Evaluations

Create an evaluation

Evaluations can be created with the creation form. You must have at least the Pro subscription level to be able to do this.

Basic evaluation settings

The first section of the evaluations creator contains basic information about the evaluation. This is mainly used for display purposes - the only exception being the Minimum questions to complete.

Name - this is the name of the evaluation, which must be unique system wide. In general it's first come, first served, but if you are the author of a very well known evaluation, we can help you work something out to avoid name squatting.
Description - a description of what the evaluation checks, etc. This field will be rendered as markdown.
Type - the types of tasks administrated by this evaluation. This is purely for informational reasons - it doesn't limit you in any way
Modalities - the types of modalities used in your tasks. This also is purely informational
Visibility - This setting can be used to specify whether your evaluation is visible to everyone. By default evaluations are publicly visible, and also can be used to test all available models. This option is only available to enterprise users.
Minimum questions to complete - this controls the number of tasks per evaluation session. When a model is tested with your evaluation, we will run at least this many tasks. The actual number of tasks seen by a model can be larger, because of various network or model errors. We retry tasks that didn't get a proper answer from a model (e.g. because of rate limiting), but only a limited number of times. Because of this, we add 5-10% extra tasks to compensate for tasks that didn't get proper responses. This doesn't mean that all of the extra tasks will be sent - as soon as we manage to grade minumum questions to complete tasks, we finish the evaluation session.

Tasks CSV URL

The next step is to provide a CSV file with the tasks for your evaluation. Check our sample file for an example of what the file should look like. You can either host it yourself and provide an URL to the file, or you can use Google Sheets and provide the link to a Sheet with the appropriate data. In the case of Google Sheets make sure to set it's sharing permissions to whoever has the link, as otherwise we won't be able to access it.

This step will try to read the file, so you'll be notified right away if we can't access it.

Configure CSV columns

In this step you specify how we should treat the various columns in your data. The first row should be a header containing the names of your columns. If you don't add this, then the values from the first row will be used as the header, which can be confusing. Each row will be made into a task on the basis of the mapping you specify. We do some basic guessing of the types of columns on the basis of the column names, but you'll most likely need to configure things anyway. Each column can be one of the following types:

Generic task columns

Redacted - rows where this type of column are not empty (so values like false or 0 will be interpreted as true) will be imported as redacted tasks. Redacted tasks are not used when evaluating models or humans, so this is basically a way to disable tasks. There can only be one such column.
Type - this specifies the type of the resulting task. Rows for which no values are defined will use the default task type. There can only be one such column. The following tasks types are supported:
- mcq - Multiple Choice Questions
Question - this column type defines questions to be sent to models to be solved, e.g. What time is it?. You can have multiple question columns - a random one will be chosen to be sent to the model during testing. This can be used for questions like What do you call a bending of the body in respect and What is used to shoot arrows, both of which can be answered with bow.

Boolean question columns

Correct - any rows which are 1 or case insensitive true or yes (so e.g. TrUe, TRue or true) will be deemed to be true statements. Anything else is false.
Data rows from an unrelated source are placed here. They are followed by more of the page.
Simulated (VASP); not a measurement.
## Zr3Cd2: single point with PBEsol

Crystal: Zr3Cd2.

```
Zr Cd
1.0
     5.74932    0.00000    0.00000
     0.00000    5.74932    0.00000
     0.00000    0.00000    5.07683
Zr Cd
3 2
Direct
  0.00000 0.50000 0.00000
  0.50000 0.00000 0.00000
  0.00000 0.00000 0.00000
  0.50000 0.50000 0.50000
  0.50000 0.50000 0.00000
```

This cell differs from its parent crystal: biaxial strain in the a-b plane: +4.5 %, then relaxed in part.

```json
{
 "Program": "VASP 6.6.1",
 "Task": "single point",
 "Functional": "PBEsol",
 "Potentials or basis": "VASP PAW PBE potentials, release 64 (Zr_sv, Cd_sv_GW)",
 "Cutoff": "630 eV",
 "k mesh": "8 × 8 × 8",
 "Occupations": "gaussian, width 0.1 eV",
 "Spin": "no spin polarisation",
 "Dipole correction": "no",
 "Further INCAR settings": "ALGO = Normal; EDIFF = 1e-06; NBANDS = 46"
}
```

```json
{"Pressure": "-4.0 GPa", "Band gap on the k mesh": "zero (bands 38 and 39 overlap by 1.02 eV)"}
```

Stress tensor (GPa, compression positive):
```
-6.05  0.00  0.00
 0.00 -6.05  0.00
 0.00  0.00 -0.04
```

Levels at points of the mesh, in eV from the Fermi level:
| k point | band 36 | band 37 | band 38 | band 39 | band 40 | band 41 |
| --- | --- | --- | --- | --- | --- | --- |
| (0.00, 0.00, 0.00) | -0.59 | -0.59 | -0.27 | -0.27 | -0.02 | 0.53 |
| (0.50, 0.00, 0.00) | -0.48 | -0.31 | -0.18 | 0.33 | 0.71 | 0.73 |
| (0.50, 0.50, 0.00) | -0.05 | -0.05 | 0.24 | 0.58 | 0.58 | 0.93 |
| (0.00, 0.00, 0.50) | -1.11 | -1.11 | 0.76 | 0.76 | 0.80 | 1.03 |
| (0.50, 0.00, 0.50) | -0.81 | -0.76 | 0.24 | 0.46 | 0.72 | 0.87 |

Multiple Choice Question columns

Correct answer - these columns contain correct answers. There can be multiple correct answer columns, but Multiple Choice Question tasks must have at least one. If you define more than 10 correct answer columns, we will ignore the additional ones.
Incorrect answer - these columns contain incorrect answers. There can be multiple incorrect answer columns, but Multiple Choice Question tasks must have at least one. If you define more than 20 incorrect answer columns, we will ignore the additional ones.

Free response question columns

Correct answer - these columns contain correct answers. There can be multiple correct answer columns, but Free Response Question tasks must have at least one. If you define more than 10 correct answer columns, we will ignore the additional ones.
Incorrect answer - these columns contain incorrect answers. There can be multiple incorrect answer columns, but Free Response Question tasks must have at least one. If you define more than 20 incorrect answer columns, we will ignore the additional ones.

Json question columns

Schema - a JSON schema specifying the structure of the expected JSON. If this is provided, all responses must conform to this schema. If not provided, then the schema will be assumed to be any valid JSON. The schema can be provided via a reference (see below).
Expected - an expected JSON object. The JSON returned by the model must have the same values as the expected object

Paraphrases

One problem with common evaluations is that they are often part of the training set. This can also happen with custom tasks, as sending them to models can result in that text getting added to future training runs. To avoid this, you can add paraphrases to your tasks - when a task has paraphrases defined, they will always be used, rather than the actual text. You can define paraphrases for any text column types. There can be multiple paraphrases for each column - the more the better. Paraphrases are declared in two steps: * first select the Paraphrase type for the column you want to use as a paraphrase * next select the column you are paraphrasing

References

In the case of tasks with schemas, or other large objects, the uploaded files would quickly become very large, containing lots of duplicate values. To avoid this, we support references for some columns, where you can just provide a string identifier, rather than the whole object. Any columns that support references will check if a given row's value is in the set of known references, and if so, will use the schema that the reference is pointing to. Reference keys can contain English letters (upper and lowercase), digits and "-", "_", and ".".

Check CSV file

Once you've defined the columns mapping, the next step will check whether everything is correct. This will do a mock attempt of creating tasks from your file, where it will just check for errors. All rows with errors or warnings will be displayed so you can correct them. This is optional - you can submit a file with errors, and those rows will simply be skipped.

If you file has columns that support references, and you have rows that seem to have references, this step will display a list of all detected references. You will have to fill them out here. Once you've specified the references, you can click Recheck to check the CSV file again with your updated references. Any errors will be displayed below the appropriate references.

Once your file has been checked, you can Save your evaluation. This will redirect you to the page of the newly created evaluation. Your tasks probably won't be imported yet - it can take up to 15 minutes for all tasks to be added.